# Study Notes on the basics of Inequality

By Gaurav Mohanty|Updated : December 17th, 2021

As you all are well aware, Inequality, whether coded or direct forms an important topic of the Reasoning Ability section. 2 questions can be asked from Direct inequality in the BBA & IPM Entrance Exam. Through This article, we are sharing important basics of Inequality.

Dear Aspirants,

Under this topic, a few statements are provided which provide the relationship between some variables, followed by some conclusions and you need to figure out which of the conclusions provided are in accordance with the statements and answer accordingly.
Before moving on to the types of questions that you may encounter under this topic, first, let us have a quick look over the meaning of different symbols.

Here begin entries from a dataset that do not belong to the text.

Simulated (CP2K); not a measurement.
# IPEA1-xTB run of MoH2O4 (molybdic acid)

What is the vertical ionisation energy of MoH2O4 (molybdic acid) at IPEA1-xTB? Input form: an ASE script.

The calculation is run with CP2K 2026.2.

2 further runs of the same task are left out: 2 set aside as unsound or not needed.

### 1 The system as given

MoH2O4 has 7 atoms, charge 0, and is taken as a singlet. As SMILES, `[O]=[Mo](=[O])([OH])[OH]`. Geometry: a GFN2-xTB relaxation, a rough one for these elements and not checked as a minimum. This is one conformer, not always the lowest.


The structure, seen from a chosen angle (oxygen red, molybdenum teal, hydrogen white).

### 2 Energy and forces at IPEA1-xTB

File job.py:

Now, you may come across a number of conditions under this topic such as -

1. When the signs face in the same direction for all the given variables. For instance, for 3 variables, the following cases are possible -

• A > B > C - Here, A > B, B > C and A > C hold true
• A > B ≥ C - Here, A > B, B > C, B = C and A > C hold true (A ≥ C would be wrong)
• A ≥ B > C - Here A > B, A = B, A > C and B > C hold true
• A ≥ B ≥ C - Here A > B, A > C, B > C, A = B, B = C and A = C hold true
• A > B = C - Here A > B, A > C and B = C hold true
• A ≥ B = C - Here, A > B, A > C, B = C and A = C hold true
• A = B > C - Here, A = B, A > C and B > C hold true
• A = B ≥ C - Here, A > C, A = B, A = C, B > C and B = C hold true

2. When the sign among the given variables changes. A number of cases may be formed in this case. For instance,

• A > B < C - Here, A > B and C > B hold true. No relationship can be established between A and C.
• A ≥ B < C - Here following conclusions may be drawn -
(a) A > B and C > B hold true. No relationship can be established between A and C.
(b) C > B and C > A when  A = B hold true.
• A ≥ B ≤ C - Here, following conclusions may be drawn -
(a) A > B, C > B and no relationship can be established between A and C.
(b) A = C when B = C
(c) A > B and A > C when  B = C
(d) C > B and C > A when A = B
• A > B ≤ C - Here following are possible -
(a) A > B, C > B and no relationship can be established between A and C.
(b) A > B and A > C when B = C
• A < B > C - Here B > A and B > C hold true. No relationship can be established between A and C.
• A ≤ B > C - here following are possible -
(a) B > A and B > C hold true. No relationship can be established between A and C.
(b) B > C and A > C when A = B
• A < B ≥ C - here following are possible -
(a) B > A and B > C hold true. No relationship can be established between A and C.
(b) B > A and C > A when B = C
• A ≤ B ≥ C - here following are possible -
(a) B > A and B > C hold true. No relationship can be established between A and C.
(b) B > A and C > A when B = C
(c) B > C and A > C when A = B

3. The case of either/or -

Consider the following statement - A > B < C = D ≤ E. For such case, no relationship can be established between A and E directly. However if conclusions are provided as -
Conclusion I . A > E
Conclusion II D < B
Conclusion III. A ≤ E
For this case, clearly, Conclusion II is wrong. However for I and III, either of the two will follow because for two given variables, either one of the following will be true -
(a) A > E
(b) A < E
(c) A = E
Hence either I or III will follow.

Key takeaways of the topic -

• If the similar sign is present between the variables, the relationship can be established between them. For instance, A > B > C ≥ D  ≥ E, here relationship can be determined for all the given variables.
• However, make sure that the similar sign does not break while drawing answers from the conclusions provided. Take the above example, A > B > C ≥ D  ≥ E, Here A > D or A > E would be correct but A ≥ D or A ≥ E would be wrong because the sign > breaks the continuity and is replaced by ≥ in the given statement.
• Whenever the signs between the variables change for a given statement, the relationship cannot be established unless a case of either/ or is given in the conclusion.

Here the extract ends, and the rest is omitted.